Tanneries also forced children to work in unhealthy conditions. More than three quarters of the tannery child workers reported disturbed sleep whilst over half of them were physically abused at work.
The SPARC report points out that many children who fail to find employment in regular workplaces eke out a living scavenging. Some 106,500 rummage through the waste produced by industry and the affluent in big cities. Around the capital Islamabad, there were probably some 4,000 scavengersabout 2,500 of them Afghans aged 10 to 14 years.
On February 15, Pakistan's National Children's Day, the Federal Minister for Social Welfare and Special Education Zobaida Jalal said that children, who represent 48 per cent of the country's total population, have a right to the government's attention and a fair allocation of resources.

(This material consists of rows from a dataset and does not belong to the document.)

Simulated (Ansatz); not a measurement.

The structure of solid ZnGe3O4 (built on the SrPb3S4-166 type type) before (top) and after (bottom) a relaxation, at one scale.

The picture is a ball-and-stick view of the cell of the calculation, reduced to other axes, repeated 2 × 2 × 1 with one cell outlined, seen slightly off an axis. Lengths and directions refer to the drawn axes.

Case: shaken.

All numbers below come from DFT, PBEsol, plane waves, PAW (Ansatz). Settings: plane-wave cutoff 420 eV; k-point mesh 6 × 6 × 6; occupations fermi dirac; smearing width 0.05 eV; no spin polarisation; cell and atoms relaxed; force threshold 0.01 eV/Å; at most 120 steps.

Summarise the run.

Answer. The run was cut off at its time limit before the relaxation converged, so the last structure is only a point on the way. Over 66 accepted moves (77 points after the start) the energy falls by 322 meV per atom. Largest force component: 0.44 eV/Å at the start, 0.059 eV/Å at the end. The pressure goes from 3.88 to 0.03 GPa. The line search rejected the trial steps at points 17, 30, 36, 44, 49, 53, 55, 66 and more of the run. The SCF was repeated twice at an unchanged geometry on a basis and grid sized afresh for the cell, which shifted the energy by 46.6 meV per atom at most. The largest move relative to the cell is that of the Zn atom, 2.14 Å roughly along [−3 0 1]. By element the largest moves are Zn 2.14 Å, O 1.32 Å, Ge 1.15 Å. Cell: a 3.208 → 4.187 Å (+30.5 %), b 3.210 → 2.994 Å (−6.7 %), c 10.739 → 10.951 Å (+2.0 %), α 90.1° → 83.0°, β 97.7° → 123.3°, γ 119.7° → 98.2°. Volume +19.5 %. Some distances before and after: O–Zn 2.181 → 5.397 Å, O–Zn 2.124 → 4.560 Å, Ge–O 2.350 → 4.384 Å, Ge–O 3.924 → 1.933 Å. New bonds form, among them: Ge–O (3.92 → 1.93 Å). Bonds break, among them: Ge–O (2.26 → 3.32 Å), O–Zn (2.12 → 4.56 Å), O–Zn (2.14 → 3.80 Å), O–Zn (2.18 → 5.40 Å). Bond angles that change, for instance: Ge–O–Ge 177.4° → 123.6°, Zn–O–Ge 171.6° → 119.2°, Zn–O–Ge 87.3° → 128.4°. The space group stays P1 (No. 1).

In April, the Minister informed Pakistan's National Assembly that in 2005 she intended to introduce laws that would make the country a more child-friendly state in accordance with the 1990 UN Convention on the Rights of the Child (CRC) that Pakistan had signed.
She stressed that ratifying the Convention was not enough; effective laws were needed to implement it.
Prime Minister Shaukat Aziz acknowledged that children were the most vulnerable social group in the country. He reiterated his government's intention to build a society that was friendlier to them, one that would improve their access to health care and development and protect them against child labour.